With a 548-133 career singles record to accompany her major victories, it’s hard not to call Martina Hingis one of the best female tennis player’s of all time, which is why TENNIS Magazine ranked Hingis 22nd in its list of the 40 Greatest Players of the magazine’s 40-year history.
Hingis was born in what is now known as Slovakia on September 30, 1980. Her parents divorced and her mother moved her daughter to Switzerland, where she was raised.
She entered pro tennis in the 1990s and was the top women’s tennis player in the world in the late 1990s.
Before she turned 19 years old, Hingis had won all five of her major singles titles.
According to Rio2016.com, Hingis plans to participate in the 2016 Olympics with Roger Federer:
Martina Hingis, 35, and Roger Federer, 34, have already started to make plans to take part in the mixed doubles, depending on their position in the international ranking, to be defined by 6 May 2016.
The only other time Hingis participated in the Olympics was in 1996 in Atlanta. according to WTA, she will also play with Belinda Bencic, and it is her dream to win an Olympic gold medal:
Among the frontrunners to pair up with Hingis in Rio will be Belinda Bencic, who partnered Hingis to victory in the decisive rubber of Switzerland’s recent Fed Cup win over Germany.
1. She Has 5 Grand Slams Titles
Hingis has one five solo Grand Slams: three Australian Opens, one Wimbledon and one U.S. Open. She has over $17 million in prize money, according to her bio on Encyclopedia.com. Her last Grand Slam win was in 1999 at the Australia Open.
The International Tennis Hall of Fame says that Hingis became the youngest Grand Slam champion in history at 15 years and 9 months old in 1996–she won the doubles title at Wimbledon–a record she still holds. They add that Hingis won the 1997 Australian Open singles championship at 16 years and 3 months old, become the youngest Aussie champion in history. That March, Hingis rose to No. 1 in world rankings and became the youngest ever to hold that position, says the International Tennis Hall of Fame. She won at the Wimbledon Championships three months later.
As a doubles player, Hingis has won all four Grand Slam tournaments in a calendar year–with two different partners no less, according to AskMen.com.
2. She Started Competing at the Age of 4 and Turned Pro at 14
Encyclopedia.com says, “Hingis first picked up a racket at the age of two, using a full-sized wooden racket with the grip cut away so she could get her small hand around it.”
At the age of three, the Hingis family moved to Roznov, where she began playing on tennis courts. She participated in her first tournament at the age of four; she lost 12-0 to an older player, says Encyclopedia.com.
Two years later, says AskMen, Hingis was playing against–and beating–girls over the age of nine.
At the age of 12, Hingis won the junior French Open. “Two years later, she took advantage of the lax age restriction rule on tour and joined as a professional,” says AskMen. Hingis turned professional in 1994, just four days after her fourteenth birthday, says Encyclopedia.com. At the end of the year, Hingis broke into the top 100.
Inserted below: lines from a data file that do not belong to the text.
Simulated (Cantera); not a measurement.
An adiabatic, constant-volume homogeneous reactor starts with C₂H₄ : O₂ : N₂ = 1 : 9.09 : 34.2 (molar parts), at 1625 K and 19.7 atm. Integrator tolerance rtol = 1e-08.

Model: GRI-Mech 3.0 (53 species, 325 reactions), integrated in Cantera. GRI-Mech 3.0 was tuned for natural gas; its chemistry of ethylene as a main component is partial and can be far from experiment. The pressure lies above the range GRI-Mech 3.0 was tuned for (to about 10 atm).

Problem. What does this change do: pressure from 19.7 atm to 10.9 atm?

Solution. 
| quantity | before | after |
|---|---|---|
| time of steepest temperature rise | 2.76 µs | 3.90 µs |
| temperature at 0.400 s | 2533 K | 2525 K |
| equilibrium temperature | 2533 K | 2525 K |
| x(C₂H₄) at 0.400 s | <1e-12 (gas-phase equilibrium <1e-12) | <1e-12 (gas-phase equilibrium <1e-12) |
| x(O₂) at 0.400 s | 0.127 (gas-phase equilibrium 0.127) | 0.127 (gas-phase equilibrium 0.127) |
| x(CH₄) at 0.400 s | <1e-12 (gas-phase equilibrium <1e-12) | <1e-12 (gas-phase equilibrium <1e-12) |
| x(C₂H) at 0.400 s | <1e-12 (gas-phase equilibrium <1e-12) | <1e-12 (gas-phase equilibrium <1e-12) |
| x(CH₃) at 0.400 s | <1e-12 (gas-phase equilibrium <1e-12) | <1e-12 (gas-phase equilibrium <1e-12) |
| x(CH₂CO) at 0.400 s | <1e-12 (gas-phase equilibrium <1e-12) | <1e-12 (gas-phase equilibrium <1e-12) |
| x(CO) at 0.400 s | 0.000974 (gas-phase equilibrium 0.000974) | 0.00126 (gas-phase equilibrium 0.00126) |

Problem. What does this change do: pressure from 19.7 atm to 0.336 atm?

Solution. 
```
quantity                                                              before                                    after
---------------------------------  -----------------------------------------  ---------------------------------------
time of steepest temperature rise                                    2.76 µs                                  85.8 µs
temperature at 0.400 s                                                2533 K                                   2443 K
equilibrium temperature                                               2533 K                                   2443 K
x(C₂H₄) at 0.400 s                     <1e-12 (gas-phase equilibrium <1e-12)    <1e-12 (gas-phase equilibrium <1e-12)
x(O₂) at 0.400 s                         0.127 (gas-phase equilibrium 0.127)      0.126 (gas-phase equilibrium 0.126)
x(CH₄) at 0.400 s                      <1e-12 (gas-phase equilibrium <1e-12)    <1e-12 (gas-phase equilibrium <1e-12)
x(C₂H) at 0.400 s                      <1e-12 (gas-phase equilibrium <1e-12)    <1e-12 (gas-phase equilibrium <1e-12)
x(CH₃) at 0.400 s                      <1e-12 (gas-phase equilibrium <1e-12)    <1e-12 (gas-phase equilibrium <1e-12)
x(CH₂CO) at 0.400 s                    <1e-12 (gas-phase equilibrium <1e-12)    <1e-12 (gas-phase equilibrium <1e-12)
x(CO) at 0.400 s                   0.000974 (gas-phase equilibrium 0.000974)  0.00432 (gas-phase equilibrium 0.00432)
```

3. Her Mother, Melanie Molitor, Has Coached Her Most of Her Career
Hingis’ mother, Melanie Molitor, was an eighteen-year-old ranked tennis player from Roznov when she married Hingis, says Encyclopedia.com. Her mother passed on her ability to Martina, and she was sure her daughter would be a tennis star. She even named her after the most celebrated female player at the time of her birth, Martina Navratilova, says CNN.
Navratilova represented the type of player and person Molitor wanted her daughter to become.
Molitor has coached Hingis throughout most of her career.
Hingis has coached a bit as well, most recently Wimbledon finalist Sabine Lisicki. Lisicki split from Hingis, however, in 2014, due to “different concepts” on her tennis, says the Sydney Morning Herald. She has also coached Belinda Bencic and Anastasia Pavlyuchenkova.
4. Hingis & Her Partner Sania Mirza Are Ranked No. 1 in Women’s Doubles
Hingis and Sania Mirza, who has been beat by Hingis a number of times, teamed up in 2015 for doubles. They teamed up for the first time in March, 2015 at Indian Wells and won the title.
According to WTA, the team is currently ranked number 1 in women’s doubles.
Hingis and Mirza, who is from India, won Wimbledon last year. However, at this year’s Wimbledon, which is happening now, they aren’t doing as well, according to ESPN:
The reigning champions lost 6-2, 6-4 to fifth seeds Timea Babos and Yaroslava Shvedova in the women’s doubles quarterfinals on No. 1 Court at the All England Club Thursday. The defeat comes after a loss in their first match at the Wimbledon warm-up event in Eastbourne, after they saw their bid to hold all four majors ended at the third-round stage of the French Open in May.
Neither have confirmed whether or not they will play together next year.
5. She’s Retired Twice
Ankle and hip injuries forced Hingis to retire in 2003, according to the International Tennis Hall of Fame. However, like it is for many athletes, retirement didn’t last long. “She returned to competitive tennis at the start of 2006 and won the Australian Open mixed doubles title (with Mahesh Bhupathi) and the Italian Open,” says the International Tennis Hall of Fame. That year she also received the Laureus World Sports award for comeback of the year.
Retirement wasn’t done with her yet, however, and just one year later, in 2007, Hingis revealed she was under investigation after testing positive for cocaine at Wimbledon, according to the International Tennis Hall of Fame. Hingis claimed her innocence and decided to retire again rather than fight the charges.
In January 2008, she was suspended for two years by the International Tennis Federation.
Surprise, surprise: Hingis returned to professional competition once again in 2013, this time strictly as a doubles player and a coach.